Whether we’re splashing along the Santa Monica coastline or throwing snowballs in the mountains near Mammoth, we get to call this lovely part of the planet our home 365 days a year. So it only makes sense that we take the time to protect it. Here are a few simple, local, ways to show our planet just how much we care.
photo: Santa Monica Farmer’s Market via Facebook
Find your Local Farmer’s Market
There’s nothing better than walking through a farmer’s market and picking your own fruits and veggies for the week. Let your kids wander and discover some new favorites – samples are an easy way to try new foods. Don’t forget to check out the vendors that sell already made items like honey, bread, cheese, and more. So why are Farmer’s Market’s so eco-friendly? For one thing the food is local and doesn’t have to travel hundreds of miles to get from the farm to your plate which means less fuel consumption. You also get to skip the plastic and packaging that comes with shopping at a large scale supermarket.
photo: Winnie L. via Yelp
Co-opportunity Market and Deli
It’s easy to teach our children from an early age that less waste is best for Mother Earth. Try buying in bulk at the Co-opportunit Market and Deli’s two locations in Culver City and Santa Monica. These are the only two, true co-ops of thier kind in the whole city. Think of it as a permanent farmer’s market that’s open every day of the week. Bring jars and cloth bags to take home your goods instead of filling up those one-time-use plastic bags at regular grocery stores. Kids will love walking down the aisles and seeing all the foods in their natural forms instead of hidden behind packaging. Plus you’ll be helping out local farmers and vendors. Don’t see what you need? Drop them a suggestion postcard in-store or virtually online and don’t be surprised if you see it on your next trip.

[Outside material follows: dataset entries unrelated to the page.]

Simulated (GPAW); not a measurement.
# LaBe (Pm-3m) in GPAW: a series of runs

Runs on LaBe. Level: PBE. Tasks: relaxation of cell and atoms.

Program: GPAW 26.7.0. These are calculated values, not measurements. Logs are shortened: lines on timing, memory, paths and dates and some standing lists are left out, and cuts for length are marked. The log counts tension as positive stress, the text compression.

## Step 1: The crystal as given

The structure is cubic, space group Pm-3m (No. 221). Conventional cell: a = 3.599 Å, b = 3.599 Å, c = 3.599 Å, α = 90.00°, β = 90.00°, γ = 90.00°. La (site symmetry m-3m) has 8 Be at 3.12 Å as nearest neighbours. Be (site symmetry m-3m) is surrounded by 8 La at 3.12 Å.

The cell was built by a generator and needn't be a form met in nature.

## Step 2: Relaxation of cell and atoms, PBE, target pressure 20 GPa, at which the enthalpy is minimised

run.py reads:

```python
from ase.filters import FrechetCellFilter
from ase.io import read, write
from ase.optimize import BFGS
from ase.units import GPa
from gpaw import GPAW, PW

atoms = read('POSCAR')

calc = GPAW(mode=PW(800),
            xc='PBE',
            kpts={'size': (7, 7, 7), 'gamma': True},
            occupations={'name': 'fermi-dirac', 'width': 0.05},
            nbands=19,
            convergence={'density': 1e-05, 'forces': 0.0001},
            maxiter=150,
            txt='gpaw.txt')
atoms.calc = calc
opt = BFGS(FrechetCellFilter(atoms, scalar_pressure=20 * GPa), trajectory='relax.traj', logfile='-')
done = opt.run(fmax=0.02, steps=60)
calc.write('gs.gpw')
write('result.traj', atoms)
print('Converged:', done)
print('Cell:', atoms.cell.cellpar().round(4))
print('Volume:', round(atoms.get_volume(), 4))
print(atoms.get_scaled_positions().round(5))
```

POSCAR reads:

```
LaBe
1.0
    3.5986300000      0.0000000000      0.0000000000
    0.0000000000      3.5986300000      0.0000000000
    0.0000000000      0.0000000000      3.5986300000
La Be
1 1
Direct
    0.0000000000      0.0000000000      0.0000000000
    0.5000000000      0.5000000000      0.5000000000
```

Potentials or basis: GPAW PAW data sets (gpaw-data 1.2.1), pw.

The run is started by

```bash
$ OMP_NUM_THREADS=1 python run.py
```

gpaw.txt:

Co-opportunity Market and Deli
8770 Washington Blvd.
Culver City, CA 90232
Santa Monica, CA 90404
Discarded clothing makes for a large portion of our waste created each year, and it’s quickly filling up our already crowded landfills. Instead of impulse buying from big box retail stores, consider buying used. On the flip side, you can always donate those items you no longer need.
A favorite clothing store among parents who don’t want to spend an arm and a leg purchasing trendy kid shirts, dresses and pants. Their offerings change weekly so there’s always something fresh to find.
652 North Larchmont Blvd.
Los Angeles, CA 90004
photo: Grow Kid Grow via Facebook
Grow Kid Grow
Located in the heart of Silverlake, you’ll find Grow Kid Grow, a hub for new and gently used children’s clothing plus shoes, accessories, and maternity wear. Because if it’s one thing kids do well, it’s grow. That’s why buying new for every growth spurt is officially out and buying used is in.
Grow Kid Grow
4310 Sunset Blvd.
Los Angeles, CA 90029
photo: Kristen Wallace Tostado
For Mom: Social Paint Cosmetics
Did you know that the average person eats one pound of lipstick per year? Better make sure you know what’s in your favorite tube before you run out and buy another. Next time you’re up for a new shade check out Social Paint, a new Los Angeles-based lip line that features five glossy, creamy shades and every one of them is certified organic, natural and gluten-free. Plus they hold their own antioxidant, anti-inflammatory, and anti-aging properties with SPF 15 for happy, healthy lips.
For Kids: Karen’s Toys
Karen’s Toys boasts one of the biggest in-store selections of the Green Toys line of 100% recycled toys in Los Angeles. From trucks and trains to tea sets and play food, you’ll find something for every tot. Also check out their toys from the brand Hape that uses bamboo materials instead of plastic.
16101 Ventura Blvd.
For the Home: Sur la Tab
A few eco-friendly changes can add up to big results for planet Earth. Switch out plastic straws for stainless steel. Ditch plastic cutlery for bamboo. Even bringing your own reusable water bottles on your next family outing will help the environment not to mention your pocketbook. You can find all of this and more at Sur la Tab, including reusable dishcloths (instead of sponges) and cloth napkins. Bonus: Check their calendar for canning classes so you can save those fresh veggies and fruit from your farmer’s market visit for later.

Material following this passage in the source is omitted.